Waiting and Watching and Watching and Waiting

As a child, my daddy had the most annoying habit on Christmas day. He’d gather us around the Christmas tree to open presents. That’s not the annoying part. No – the annoying part was where we’d have to wait. Wait for our turn to open gifts and Watch as everyone opened each of their gifts. Waiting and watching. Watching and waiting.

Why all the pageantry? In hindsight, it was all fitting. In lean years, Christmas seemed like more than it was. In abundant years, well . . . Christmas seemed like just a little more.
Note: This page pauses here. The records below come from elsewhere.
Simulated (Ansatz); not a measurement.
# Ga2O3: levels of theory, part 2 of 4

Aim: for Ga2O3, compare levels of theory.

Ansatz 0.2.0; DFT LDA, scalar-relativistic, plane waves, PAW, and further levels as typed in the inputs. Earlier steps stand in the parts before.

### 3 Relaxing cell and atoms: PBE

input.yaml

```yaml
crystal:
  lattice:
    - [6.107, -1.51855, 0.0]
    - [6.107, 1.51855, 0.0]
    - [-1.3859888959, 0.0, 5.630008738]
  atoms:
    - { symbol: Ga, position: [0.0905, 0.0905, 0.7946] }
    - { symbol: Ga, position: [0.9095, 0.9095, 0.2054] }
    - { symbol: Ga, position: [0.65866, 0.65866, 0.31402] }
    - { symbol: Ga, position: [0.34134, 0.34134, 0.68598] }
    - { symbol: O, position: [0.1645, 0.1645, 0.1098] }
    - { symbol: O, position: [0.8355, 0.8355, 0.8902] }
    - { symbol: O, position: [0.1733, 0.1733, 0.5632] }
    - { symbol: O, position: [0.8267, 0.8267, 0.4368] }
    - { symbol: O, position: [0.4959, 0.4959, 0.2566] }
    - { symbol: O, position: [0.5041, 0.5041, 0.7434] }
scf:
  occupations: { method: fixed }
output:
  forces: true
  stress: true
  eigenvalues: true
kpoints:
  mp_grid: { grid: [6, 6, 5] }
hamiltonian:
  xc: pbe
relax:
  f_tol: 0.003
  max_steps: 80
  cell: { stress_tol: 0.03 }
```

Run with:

As I grew older, I incorporated Daddy’s Christmas torture into my own holiday traditions. The girls, Brooke especially, voiced displeasure with the waiting and watching. (See how I knocked out two birds with one stone there. #momgoals)

Too often, I get frustrated with the waiting. I want it now. Yet, we always seem to be waiting on something – until we are old enough to stay up until 10; until we get to high school; until we are old enough to vote; until we are head off to college; until we find that one true love; until we have children; until we retire . . .And, we I don’t just wait. We I drive that train at supersonic speed.

We rush through our days. We rush through our lists. We rush through our traditions. Traveling at lightspeed, the everyday miracles blur in our periphery. From time to time, the big ones catch our eyes, but the little ones whiz right by.

Daddy’s infuriating tradition was really about the watching. It was about due time. It is about dialing down the days. It is about lingering through our lists. It is about treasuring our traditions. It is about putting on the brakes.

It’s about the journey.

Does anyone else have a little pillow – maybe cross-stitched or lettered in felt – that reads “The Little Things are the Big Things”? Okay, maybe it’s just me. Brooke used to make fun of me and that corny little pillow. Yet, at some point, she moved it from the sofa to her bed. I’m sure if she were here, she’d give me some perfectly logical reason for pilfering my pillow. But, I’d like to think that she took the meaning of it to heart. There certainly was a great deal of evidence that she did. For a “kid,” she took a lot of time for family and friends and strangers. This is what watching is all about.

Slow down. Bask in the glory of the mundane miracles – an unexpected visit from a friend; a child toddling through their first steps; a smile from a stranger; finding a twenty in your coat pocket; dinner on the table at the end of a long, full day; Thursday Night Football; learning to canter; the sound of wind chimes  paying it forward in the drive-through line; setting up your first apartment; showing your black thumb who’s boss; white lights on a fresh Christmas tree; baking fresh cookies for a neighbor; matching stockings; watching Elf on a Silent Night . . .

It’s about seeking authentic joy even when the road is bumpy.

Dear Lord, give us eyes to see through the monotony of daily life. Help our hearts muse at the mundane. Enlighten us to the “little” things. Send your Spirit to fill ours with authentic joy as we strive to dial down our days and to linger through our lists. Let our traditions honor your traditions. As we celebrate the birth of your Son, Jesus, remind us what it really means to wait and to watch.